Question

Ionic potential $(\phi )$ of electropositive elements will be highest in which of the following compounds?
(A) $CsCl$
(B) $MgC{l_2}$
(C) $Al{F_3}$
(D) $S{F_6}$

Answer 1

Hint:As we know that the ionic potential is basically defined as the ratio of the charge to size of any ion. We also know that while moving down the group ionic radius of an atom increases.

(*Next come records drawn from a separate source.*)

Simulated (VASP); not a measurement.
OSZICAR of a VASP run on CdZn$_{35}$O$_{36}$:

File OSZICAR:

Complete step-by-step answer:We all know that the ionic potential gives us the information about the strength of an ion which will be electrostatically attracted or repelled by the ions with opposite charge. It is determined as the ratio as shown below:
$\phi = \dfrac{{charge}}{{ionic\;radius}}$
We can see that the ionic radius is inversely proportional to the ionic potential, so we can say that the ions with smaller radii will have more ionic potential and vice versa. However , ionic potential gives a sense of how strongly or weakly the ion will be electrostatically attracted to ions of opposite charge.
Ionic potential is very useful in understanding the behaviour of hard cations . Cations of low ionic potential like $N{a^ + }$ are typically soluble because they make weak bonds with ${O^{2 - }}$.
Now, we know that the Sulphur hexafluoride ($S{F_6}$) possesses the smallest ionic radii, followed by Aluminium fluoride, Magnesium chloride and lastly Cesium chloride.
Thus the order of ionic potential becomes: $S{F_6} > Al{F_3} > MgC{l_2} > CsCl$

Therefore, the correct answer is (D).

Note:Remember that the ionic potential is also used in determining the polarising power of a cation. Also, it tells us about the charge density of the ion, if the denser is the charge, stronger will be the bond which is formed by that ion with the ions having opposite charge.